I know this thread is old, but I saw Al Foster last night with his quartet at Birdland. What an experience!

He played some of the most beautiful music I've ever seen. So musical and played with so much expression! Comped the bass and piano and sax beautifully and swung as hard as anyone. I sat four feet from the drum set looking at him from the side. He had his eyes closed and a huge smile on his face the entire show. Made lots of mistakes (assumably as a result of his age), but turned every single one of them into music. He'd go for something and when he couldn't finish it properly, he'd laugh, and then just repeat that mistake it make it sound musical.

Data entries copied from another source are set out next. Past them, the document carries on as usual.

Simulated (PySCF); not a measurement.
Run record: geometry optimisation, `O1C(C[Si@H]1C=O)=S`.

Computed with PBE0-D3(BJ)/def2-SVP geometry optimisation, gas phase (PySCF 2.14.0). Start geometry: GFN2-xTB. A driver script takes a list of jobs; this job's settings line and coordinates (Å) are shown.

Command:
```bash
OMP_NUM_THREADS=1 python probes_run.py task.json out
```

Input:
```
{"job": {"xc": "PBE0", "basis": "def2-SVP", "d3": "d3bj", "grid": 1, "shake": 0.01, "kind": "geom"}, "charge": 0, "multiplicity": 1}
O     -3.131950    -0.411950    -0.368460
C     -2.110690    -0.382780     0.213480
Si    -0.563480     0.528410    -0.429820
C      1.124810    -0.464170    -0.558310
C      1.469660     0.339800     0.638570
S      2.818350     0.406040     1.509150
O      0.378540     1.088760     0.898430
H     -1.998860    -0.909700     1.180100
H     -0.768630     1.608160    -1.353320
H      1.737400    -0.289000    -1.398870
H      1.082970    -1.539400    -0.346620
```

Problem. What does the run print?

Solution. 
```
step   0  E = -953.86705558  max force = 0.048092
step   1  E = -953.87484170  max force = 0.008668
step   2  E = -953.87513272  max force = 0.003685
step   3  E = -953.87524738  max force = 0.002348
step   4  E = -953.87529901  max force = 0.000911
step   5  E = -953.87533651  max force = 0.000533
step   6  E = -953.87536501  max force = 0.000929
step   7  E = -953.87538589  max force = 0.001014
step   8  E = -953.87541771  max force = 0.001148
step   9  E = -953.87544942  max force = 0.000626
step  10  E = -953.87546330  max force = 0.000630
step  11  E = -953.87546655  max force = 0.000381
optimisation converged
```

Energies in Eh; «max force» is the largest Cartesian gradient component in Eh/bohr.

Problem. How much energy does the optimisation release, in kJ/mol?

Chatted with him for twenty minutes after the show and he's just such a beautiful soul. Such a great person. My uncle told him about going to watch Elvin at the Vanguard twenty years ago, and he could never get the seat closest to Elvin since he (Foster) was always in that seat, so my uncle would sit right behind him every time he'd go and see Elvin. He was also so thrilled that a young, beginning drummer was into jazz and coming to see him play live.

It was a lot of long handshakes, laughs, and hugs after the show, and then rushing to catch the train. He provided a musical experience I will not ever forget!

I wanted to extend my stay here in New York to go see Jack DeJohnette play his 70th Birthday Concert in Woodstock tomorrow night, but it would have been too expensive. This made up for it in a big way!